Reputation: 31
Background: We are aggregating content from some websites (with permission) for use in supplementary search functions for another application. An example is the news section of https://centenary.bahai.us. We thought to use xidel for this purpose, since the template file paradigm seems an elegant way to extract data from html, e.g. for a template:
<h1 class="title">{$title}</h1>?
<div class="node build-mode-full">
{$url:=$url}
<div class="field-field-audio">?
<audio src="{$audio:='https://' || $host || .}"></audio>?
</div>?
<div class="field-field-clip-img">
<a href="{$image:='https://' || $host || .}" class="imagefield-field_clip_img"></a>*
</div>?
<div class="field-field-pubname">{$publication}</div>?
<div class="field-field-historical-date">{$date}</div>?
<div class="location"><div class="adr">{$location}</div>?</div>?

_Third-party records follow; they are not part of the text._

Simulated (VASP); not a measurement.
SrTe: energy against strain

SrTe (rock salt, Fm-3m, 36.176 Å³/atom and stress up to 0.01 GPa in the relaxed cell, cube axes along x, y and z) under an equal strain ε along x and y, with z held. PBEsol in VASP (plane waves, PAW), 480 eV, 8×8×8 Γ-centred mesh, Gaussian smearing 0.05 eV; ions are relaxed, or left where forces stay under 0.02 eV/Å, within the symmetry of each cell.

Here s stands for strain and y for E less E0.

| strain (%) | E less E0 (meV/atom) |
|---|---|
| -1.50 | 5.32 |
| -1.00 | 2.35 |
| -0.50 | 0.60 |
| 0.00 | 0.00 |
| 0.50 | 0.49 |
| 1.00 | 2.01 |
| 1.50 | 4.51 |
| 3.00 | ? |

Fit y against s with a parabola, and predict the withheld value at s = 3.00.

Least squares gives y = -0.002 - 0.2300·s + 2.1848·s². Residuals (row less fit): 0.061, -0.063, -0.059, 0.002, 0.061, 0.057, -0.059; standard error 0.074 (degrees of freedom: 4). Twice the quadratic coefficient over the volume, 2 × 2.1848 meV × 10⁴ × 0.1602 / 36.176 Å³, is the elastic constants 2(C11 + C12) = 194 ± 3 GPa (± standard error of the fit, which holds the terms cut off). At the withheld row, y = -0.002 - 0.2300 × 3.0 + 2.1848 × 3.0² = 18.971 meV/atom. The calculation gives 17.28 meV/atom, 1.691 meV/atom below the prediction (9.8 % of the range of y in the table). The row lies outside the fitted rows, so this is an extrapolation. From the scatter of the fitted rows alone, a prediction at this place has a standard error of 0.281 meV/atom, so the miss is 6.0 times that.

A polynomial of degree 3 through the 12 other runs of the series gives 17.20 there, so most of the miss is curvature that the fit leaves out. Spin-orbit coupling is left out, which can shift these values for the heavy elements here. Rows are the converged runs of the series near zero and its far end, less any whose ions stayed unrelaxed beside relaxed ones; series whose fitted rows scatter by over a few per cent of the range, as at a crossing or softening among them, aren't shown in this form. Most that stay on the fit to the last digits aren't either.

<div class="node-body">{$text}</div>
</div>?
...we can run a command like the following:
xidel "https://centenary.bahai.us" -e "$(< template.html)" -f "//a[contains(@href, '/news/')]" --silent --color=never --output-format=json-wrapped > index.json
...which will give us json formatted data from all the news pages on centenary.bahai.us. An example article would look like this:
{
"title": "Bahá’ísm the Religion of Brotherhood",
"url": "https://centenary.bahai.us/news/bahaism-religion-brotherhood",
"audio": "https://centenary.bahai.us/sites/default/files/453_0.mp3",
"image": "https://centenary.bahai.us/sites/default/files/imagecache/lightbox-large/images/press_clippings/03-31-1912_NYT_Bahaism_the_Religion_of_Brotherhood.png",
"publication": "The New York Times",
"date": "March 31, 1912",
"location": "New York, NY",
"text": "A posthumous volume of “Essays in Radical Empiricism,” by William James, will be published in April by Longmans, Green & Co. This house will also bring out “Leo XIII, and Anglican Orders,” by Viscount Halifax, and “Bahá’ísm, the Religion of Brotherhood, and Its Place in the Evolution of Creeds,” by Francis H. Skrine. In the latter an analysis is made of the Gospel of Bahá’u’lláh and his successor. ‘Abdu’l-Bahá — whose arrival in this country is expected early in April — and a forecast is attempted of its influence on civilization."
},
That's just beautiful, and a whole lot easier than some mishmash of httrack and pup or (God forbid) sed and regex, but there are a few issues:
--silent
flag, we still get status messages in the output which invalidate the json, such as **** Retrieving (GET): https://centenary.bahai.us ****
or **** Processing: https://centenary.bahai.us/ ****
or ** Current variable state: **
Xidel seems like a game-changing tool which should make this job possible with a one-line command and a simple extract template file; what am I missing here?
Upvotes: 3
Views: 1250
Reputation: 3443
Judging from the use of $(< template.html)
I guess you're on a Linux distro. In that case your quoting is wrong. See #9 and #10 here.
Since you're using an extraction-template-file I would've said --extract-file=template.html
would be the parameter to use, but your -e "$(< template.html)"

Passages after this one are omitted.